Although the sparse, delicate, and spacious sound world of Morton Feldman’s later epic-length compositions hovers around the music of his widow Barbara Monk Feldman, she goes her own way. If anything, the slow-moving notes, muted sonorities, and canny registral deployment characterizing her solo piano composition Soft Horizons brings to mind Alvin Curran’s Inner Cities series. The music appears static on the surface, yet repeated hearings reveal careful balancing of consonance and dissonance, of single notes and chords.
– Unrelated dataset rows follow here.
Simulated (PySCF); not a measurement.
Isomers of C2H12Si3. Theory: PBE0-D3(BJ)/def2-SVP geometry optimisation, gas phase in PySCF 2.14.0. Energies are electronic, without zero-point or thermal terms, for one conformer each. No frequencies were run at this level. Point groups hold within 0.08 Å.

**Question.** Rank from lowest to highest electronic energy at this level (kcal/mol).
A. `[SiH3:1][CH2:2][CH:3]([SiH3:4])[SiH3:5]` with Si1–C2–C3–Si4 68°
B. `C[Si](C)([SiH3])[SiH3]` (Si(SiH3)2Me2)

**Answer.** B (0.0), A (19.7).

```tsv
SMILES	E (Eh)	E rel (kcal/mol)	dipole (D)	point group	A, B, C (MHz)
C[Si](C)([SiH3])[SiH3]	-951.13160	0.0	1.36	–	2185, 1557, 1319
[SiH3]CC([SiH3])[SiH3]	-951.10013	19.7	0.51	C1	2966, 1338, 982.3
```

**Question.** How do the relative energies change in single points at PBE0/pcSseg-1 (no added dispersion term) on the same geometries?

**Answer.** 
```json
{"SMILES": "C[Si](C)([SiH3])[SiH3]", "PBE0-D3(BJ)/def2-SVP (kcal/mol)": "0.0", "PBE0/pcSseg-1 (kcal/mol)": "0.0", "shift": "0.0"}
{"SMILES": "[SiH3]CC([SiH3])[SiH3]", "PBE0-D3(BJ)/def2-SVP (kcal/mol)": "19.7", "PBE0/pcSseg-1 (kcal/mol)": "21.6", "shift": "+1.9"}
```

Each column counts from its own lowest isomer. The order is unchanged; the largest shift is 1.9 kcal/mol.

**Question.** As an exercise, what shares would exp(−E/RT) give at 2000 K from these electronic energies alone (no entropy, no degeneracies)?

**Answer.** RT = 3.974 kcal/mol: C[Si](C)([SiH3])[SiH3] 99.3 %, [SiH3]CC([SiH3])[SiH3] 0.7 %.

In both the String Quartet and The Chaco Wilderness, Monk Feldman succeeds in her intention to evoke northern New Mexico’s high deserts through sound alone. In the Quartet, high-register harmonics and decorative gestures weave in and out of long sustained melodic lines. On the other hand, the relatively brief triptych The Chaco Wilderness, scored for lute, clarinet, guitar/mandolin, piano, and vibraphone is about quiet timbral blending. Soft Horizons holds my attention more than the other two works, although listeners sympathetic to Monk Feldman’s aesthetic may disagree.
It’s best to listen to each work by itself rather than to all three in succession, and in a calm environment without distraction. The music particularly lends itself well to headphone listening. Performances and sonics are ideal, as are Benjamin Levy’s scholarly, cogently descriptive booklet notes.